Prove the Mountains Move is the seventh album from local post punk specialists EXEK, released on New York's DFA Records. At the core of the group is vocalist, multi-instrumentalist, and producer Albert Wolski, who's released music under the EXEK name since 2014, working with a rotating crew of collaborators across seven albums. The current six-piece includes trumpet, synthesisers, bass, drums, and guitar. It's the same lineup featured on Live at RRR, a vinyl document of the band's April 2024 Live to Air session for Triple R. You're lucky if you have one, they only pressed 200 copies last September. And the cover image is a classic, Joe Brnadic of Astral Glamour in a post-show embrace with Albert, captured by Clara Slewa of Velvet Haze.

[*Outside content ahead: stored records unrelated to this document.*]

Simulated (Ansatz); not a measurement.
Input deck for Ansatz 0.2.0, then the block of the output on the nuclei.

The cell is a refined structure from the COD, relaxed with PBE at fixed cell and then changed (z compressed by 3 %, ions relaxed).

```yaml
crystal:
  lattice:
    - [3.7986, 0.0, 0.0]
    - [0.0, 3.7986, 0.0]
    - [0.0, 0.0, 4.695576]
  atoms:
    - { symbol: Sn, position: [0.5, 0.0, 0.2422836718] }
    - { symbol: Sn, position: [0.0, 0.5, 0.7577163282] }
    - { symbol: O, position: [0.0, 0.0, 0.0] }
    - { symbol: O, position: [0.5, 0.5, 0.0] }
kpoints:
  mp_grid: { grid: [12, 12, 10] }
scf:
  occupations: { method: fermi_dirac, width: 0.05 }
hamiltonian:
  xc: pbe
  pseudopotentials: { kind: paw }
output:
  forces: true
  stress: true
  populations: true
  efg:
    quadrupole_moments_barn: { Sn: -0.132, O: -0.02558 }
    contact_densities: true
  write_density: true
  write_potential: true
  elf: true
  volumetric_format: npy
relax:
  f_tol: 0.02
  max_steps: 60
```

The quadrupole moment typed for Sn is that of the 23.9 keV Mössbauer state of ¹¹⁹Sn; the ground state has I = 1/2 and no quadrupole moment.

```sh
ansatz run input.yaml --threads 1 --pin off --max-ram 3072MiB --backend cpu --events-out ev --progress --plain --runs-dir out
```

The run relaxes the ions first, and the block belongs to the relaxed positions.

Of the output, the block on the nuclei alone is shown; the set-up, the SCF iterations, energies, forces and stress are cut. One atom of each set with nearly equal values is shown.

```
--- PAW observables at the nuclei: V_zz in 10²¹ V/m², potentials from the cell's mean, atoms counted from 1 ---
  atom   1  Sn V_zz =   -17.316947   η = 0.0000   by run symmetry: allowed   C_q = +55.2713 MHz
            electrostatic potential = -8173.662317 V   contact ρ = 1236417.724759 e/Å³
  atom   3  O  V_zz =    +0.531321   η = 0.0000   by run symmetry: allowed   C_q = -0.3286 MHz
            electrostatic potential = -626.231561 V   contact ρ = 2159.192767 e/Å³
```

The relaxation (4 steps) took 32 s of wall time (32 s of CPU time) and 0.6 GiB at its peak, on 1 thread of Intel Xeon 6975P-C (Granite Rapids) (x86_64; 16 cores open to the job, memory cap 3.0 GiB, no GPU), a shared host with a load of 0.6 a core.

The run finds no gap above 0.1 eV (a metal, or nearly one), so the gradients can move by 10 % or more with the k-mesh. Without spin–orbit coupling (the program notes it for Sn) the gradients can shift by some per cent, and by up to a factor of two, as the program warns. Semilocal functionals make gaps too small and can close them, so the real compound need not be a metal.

The DFA deal came after Wolski sent the label a cold Instagram message. Turns out the label was already listening. The album's eight tracks sit on the dub-inflected drums, motorik rhythms, layered synthesisers, and elastic bass lines that EXEK have worked with since their 2016 debut Biased Advice. But the production here is more open, the vocals are cleaner and more upfront. Wolski's spoken about being drawn to mainstream pop during the recording - Pearl Jam, Sheryl Crow, The Go-Go's - and the choruses reflect that, although the band's signature foundations remain. 'Sidestepping' is built around synths and a locked groove. 'Arrivederci Back Pain' rides ascending guitar riffs to what Wolski describes as a Wagner-influenced middle eight.
Lyrically, the album moves through a series of surrealist vignettes, a food court populated by dust bunnies, an experimental chiropractor at Changi Airport, a meditation on spray bottles and glass-bottom boats. The band will be taking the songs on tour, joining LCD Soundsystem for a Boston residency this April before headlining TV Eye in New York.